“Made in the USA” – Homeless in America


A simple corrugated shipping box.

Thousands of reused, soiled, and ripped boxes in cities throughout America are the sole modes of communication homeless citizens have to convey their messages of need to the broader public. For the vast majority of people going about their daily routines, the homeless are an invisible distraction -- humans to depersonalize, walk by, or put out of mind. Such inattention – and at times contempt – has ensnared countless communities and ensured the continuity of the homeless problem. 

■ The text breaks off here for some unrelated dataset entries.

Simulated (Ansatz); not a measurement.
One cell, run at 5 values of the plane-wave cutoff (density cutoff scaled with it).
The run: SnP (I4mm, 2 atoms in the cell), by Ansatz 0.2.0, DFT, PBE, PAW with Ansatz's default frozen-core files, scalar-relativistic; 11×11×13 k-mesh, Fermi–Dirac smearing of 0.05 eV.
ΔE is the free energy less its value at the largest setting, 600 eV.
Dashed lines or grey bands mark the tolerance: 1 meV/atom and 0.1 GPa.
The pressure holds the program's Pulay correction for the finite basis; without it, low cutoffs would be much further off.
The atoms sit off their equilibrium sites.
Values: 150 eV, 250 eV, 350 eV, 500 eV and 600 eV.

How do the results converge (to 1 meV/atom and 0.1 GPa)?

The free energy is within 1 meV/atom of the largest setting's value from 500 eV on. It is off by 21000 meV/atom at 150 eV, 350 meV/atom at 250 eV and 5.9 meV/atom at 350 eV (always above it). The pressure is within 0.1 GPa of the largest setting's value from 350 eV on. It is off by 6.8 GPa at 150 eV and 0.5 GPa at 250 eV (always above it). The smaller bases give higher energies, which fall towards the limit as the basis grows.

The homeless person(s) is often the first and most accessible social issue a child growing up or a person new to a city is exposed to. Despite that, it is an issue that persists decade to decade and encumbers some of the most fragile or sympathetic members of America’s social fabric: unemployed, displaced and disabled veterans; young adults aged out of foster care with no support network and no job; child and spousal abuse victims, the mentally ill, and the plain unfortunate whose lives have turned catastrophic.

For many Americans, the homeless problem does not occupy a consequential space in their minds and souls until the homeless become a perceived safety/sanitary “nuisance” or “blight” in direct proximity to their neighborhoods or preferred public spaces.

Homelessness in America – the same America whose can-do and innovative spirit is the envy of the world – should seem oxymoronic.

But America appears to have thrown up its hands.

The “Made in the USA” project is a societal indictment that pointedly focuses attention on America’s failure to adequately remedy the homeless problem, and utilizes a standard-size corrugated shipping box as the vehicle to highlight the absurdity of the situation in the U.S.

Taking note of the nation’s fruitlessness in rectifying the homelessness problem, and in an effort to wake up the country, the corrugated box has been designed from the outside and functionally looks and can be utilized as a normal corrugated shipping carton – the inside of the box, however, is like no box anywhere.

On each of the four inside box panels is a separate, pre-printed standard or generic homeless message in machine-press-generated block letters: HOMELESS VET, WILL WORK FOR FOOD OR SHELTER; HUNGRY MOTHER WITH KIDS; HOMELESS AND HIV POSITIVE; OUT OF LUCK BUT NOT HOPE, BLESS YOU FOR YOUR HELP. In smaller letters on each underside box flap is written with double entendre, PLEASE DO NOT DISCARD, or USABLE PANELS. And lastly, on the inside bottom of the shipping box in pre-printed letters reads, PRE-PRINTED IN THE UNITED STATES. 

The message is that we have done so little as a country to reverse the homelessness issue that perhaps all we can do is just pre-print the messages for the homeless and save them the trouble. It is a searing statement of irony, outrageousness, and emblematic of what we are as a society.